Grindhouse at the Multiplex: John Carpenter’s ESCAPE FROM NEW YORK and THE THING

By Sean Rogers

After the decline of the studio system, Hollywood would often struggle to find fresh ways of generating sure-fire hits. 1969, for instance, saw the release and surprise success of Easy Rider, whereupon the studios, the story goes, decided the “youth picture” was where the money was. Universal, however, discovered otherwise in 1971 when both The Hired Hand and The Last Movie, Peter Fonda and Dennis Hopper’s Easy Rider follow-up projects, flopped spectacularly (as did Monte Hellman’s Two-Lane Blacktop, among the first films released by Universal’s youth-oriented division). In the early 1980s, John Carpenter’s films provide a similar object lesson in industry obtuseness, this time with regard to the profitable corner of the market carved out by exploitation films in the 1970s. These genre picture’s inherent transgressive qualities may simply have proved too unseemly for the larger, blander platform of multiplexes and PR campaigns the studios would present to them.

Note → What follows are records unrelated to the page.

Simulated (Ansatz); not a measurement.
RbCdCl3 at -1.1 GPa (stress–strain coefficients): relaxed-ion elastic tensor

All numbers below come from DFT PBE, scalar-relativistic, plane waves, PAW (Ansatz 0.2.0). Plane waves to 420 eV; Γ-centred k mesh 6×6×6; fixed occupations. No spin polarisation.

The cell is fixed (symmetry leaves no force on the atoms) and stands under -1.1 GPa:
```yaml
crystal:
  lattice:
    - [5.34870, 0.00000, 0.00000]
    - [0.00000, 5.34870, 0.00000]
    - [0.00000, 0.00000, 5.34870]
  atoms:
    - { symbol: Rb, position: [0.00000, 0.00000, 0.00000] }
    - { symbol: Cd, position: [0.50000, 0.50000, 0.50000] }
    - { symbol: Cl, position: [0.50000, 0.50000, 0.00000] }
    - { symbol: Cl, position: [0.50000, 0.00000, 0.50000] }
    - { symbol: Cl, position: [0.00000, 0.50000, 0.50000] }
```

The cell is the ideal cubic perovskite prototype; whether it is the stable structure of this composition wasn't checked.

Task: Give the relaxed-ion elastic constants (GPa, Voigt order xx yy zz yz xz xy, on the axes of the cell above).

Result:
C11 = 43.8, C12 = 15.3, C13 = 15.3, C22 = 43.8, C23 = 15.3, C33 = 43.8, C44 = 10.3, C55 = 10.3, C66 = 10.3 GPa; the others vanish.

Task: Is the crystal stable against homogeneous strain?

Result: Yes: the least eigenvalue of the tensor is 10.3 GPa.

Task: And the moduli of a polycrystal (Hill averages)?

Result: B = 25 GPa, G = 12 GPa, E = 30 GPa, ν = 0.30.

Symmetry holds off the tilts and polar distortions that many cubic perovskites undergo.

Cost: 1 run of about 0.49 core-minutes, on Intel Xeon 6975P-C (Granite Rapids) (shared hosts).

1981’s Escape from New York marked the last time a John Carpenter film would be independently financed for some years. Carpenter’s films, to that point, had often proved immensely lucrative for his backers, with well-known success story Halloween (1978) returning well over a hundred times its meager budget. Escape proved no exception, grossing several times its cost, despite being the filmmaker’s most expensive production to date. Shot in St. Louis, featuring a President with more of a British than a Texan accent, a tough guy hero only recently graduated from Disney matinees, and state of the art matte painting and set design, the film is a marvelous, convincing fake, depicting a dystopian future in which Manhattan has been turned into a maximum-security prison. A group of extremists have succeeded in stranding the President (Donald Pleasence) in the city on the eve of a direly important nuclear arms summit, and the only man deemed badass enough to find and rescue him is a former Special Forces man turned one-eyed convict, Snake Plissken (Kurt Russell).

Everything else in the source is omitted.